The Mummy's place in cinema needs almost no introduction. Whether you know it from Boris Karloff's iconic masterpiece, Brendan Fraser's campy 90s reboot, or the character's hundreds of other on-screen appearances, you already get the general gist of what it's all about. This fresh new take introduces us to a new protagonist, Nick Morton (Tom Cruise). He, along with friend Chris Vail (Jake Johnson), scavenge for treasures overseas that they can later sell on the black market. They think of themselves first, uncaring towards preserving what historical value their treasures may hold, but when searching through the Middle East, Nick and Chris uncover a treasure unlike any they've found before. It's an Ancient Egyptian tomb, curiously found hundreds of kilometers outside of Egypt. Inside this tomb, unbeknownst to either of them, rests an evil waiting to return.

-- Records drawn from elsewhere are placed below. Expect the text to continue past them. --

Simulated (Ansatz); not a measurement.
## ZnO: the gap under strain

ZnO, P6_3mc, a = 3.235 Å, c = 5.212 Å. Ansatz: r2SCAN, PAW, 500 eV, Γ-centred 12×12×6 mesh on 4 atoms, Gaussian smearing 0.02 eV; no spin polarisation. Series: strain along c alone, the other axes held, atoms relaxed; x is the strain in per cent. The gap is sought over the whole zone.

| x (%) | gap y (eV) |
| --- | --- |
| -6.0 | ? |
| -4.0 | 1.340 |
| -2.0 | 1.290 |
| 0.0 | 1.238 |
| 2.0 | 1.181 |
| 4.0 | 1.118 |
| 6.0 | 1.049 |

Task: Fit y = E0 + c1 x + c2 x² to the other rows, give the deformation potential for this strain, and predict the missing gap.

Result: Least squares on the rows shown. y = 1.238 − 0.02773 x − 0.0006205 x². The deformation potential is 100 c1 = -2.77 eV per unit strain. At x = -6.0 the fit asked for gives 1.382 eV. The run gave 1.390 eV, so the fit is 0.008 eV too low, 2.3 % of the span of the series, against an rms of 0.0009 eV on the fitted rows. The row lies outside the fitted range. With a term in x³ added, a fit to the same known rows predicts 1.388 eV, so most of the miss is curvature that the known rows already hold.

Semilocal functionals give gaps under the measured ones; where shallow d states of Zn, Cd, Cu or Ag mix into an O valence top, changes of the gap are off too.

No matter your feelings on the man's personal life, Tom Cruise, as an actor, always strives for authenticity. He cares for his audience, willing to go the extra mile for the sake of entertainment, whether it's climbing up the outside of the world's tallest building or hanging onto the side of a plane mid-flight. His films are entertaining. Even the bad ones, and unfortunately there's a small handful, rarely bore due to his natural charisma and boyish charm. The man knows how to entertain. The Mummy sees him taking on somewhat of a different role. There's still plenty of action, one-liners and an inhuman amount of running (fitting for a monster movie), but he's not reprising the typical Tom Cruise character. Nick is a man who’s absolutely clueless and scared shitless. He's daring, adventurous and willing to do whatever he can to survive, but he's arrogant and headstrong. His own life comes first. Especially as the film unfolds, and Russell Crowe's ambiguously sided Dr. Jekyll comes into the mix, it becomes clear that Nick is way out of his league, making for a surprising subversion from your typical Cruise movie.
The opening sequences, unlike the later moments which I will discus momentarily, have focus. There’s an uneasy atmosphere, full of creepy crawlies of all shapes and sizes. Having the film set in present day London creates a lot of restrictions with its storytelling abilities. You can’t have as many big Egyptian set pieces as previous installments did, and there’s way more cars than there are evil entities. It does something different, yes, and when it’s focusing predominantly on the whole undead mummy storyline, it works as well as it can. Sofia Boutella is wickedly evil as the titular villain. The idea behind her character works. She’s given the groundwork for a compelling villain, both in design and movement. Boutella provides a twisted, uncomfortable walk, enough to put any moviegoer on the edge, but she needs a better movie to work with. It’s a slight, super-minor spoiler, but as seen in the trailer, Boutella’s character spends a big slice of the film held captive, never able to shine or bring on the scares. If given a better-written script, she could’ve been fantastic. Instead, her potential is wasted.
Dr. Jekyll, and the brief appearance of Mr. Hyde, will no doubt play a bigger part in the universe going forward. The Mummy is full to the brim with Dark Universe set up and Easter Eggs, and it's both the best and worst part of the movie. Its biggest problem lies in the fact that this isn't really a Mummy movie. Technically, yes, it is, but it's more so Dark Universe: Chapter 1 than anything else. One of the biggest reasons that the original monster movies worked so well were because you could watch each of them as their own thing, unrelated to the other films in the franchise. Even The Bride of Frankenstein, my personal favourite, makes for a compelling watch without the existence of the first Frankenstein movie. Before crossing over with other characters, the filmmakers first and foremost tried to make a movie that could stand on its own. They didn’t need a thousand sequels. This is a concept The Mummy fails to grasp, putting aside its own story for the sake of setting up others.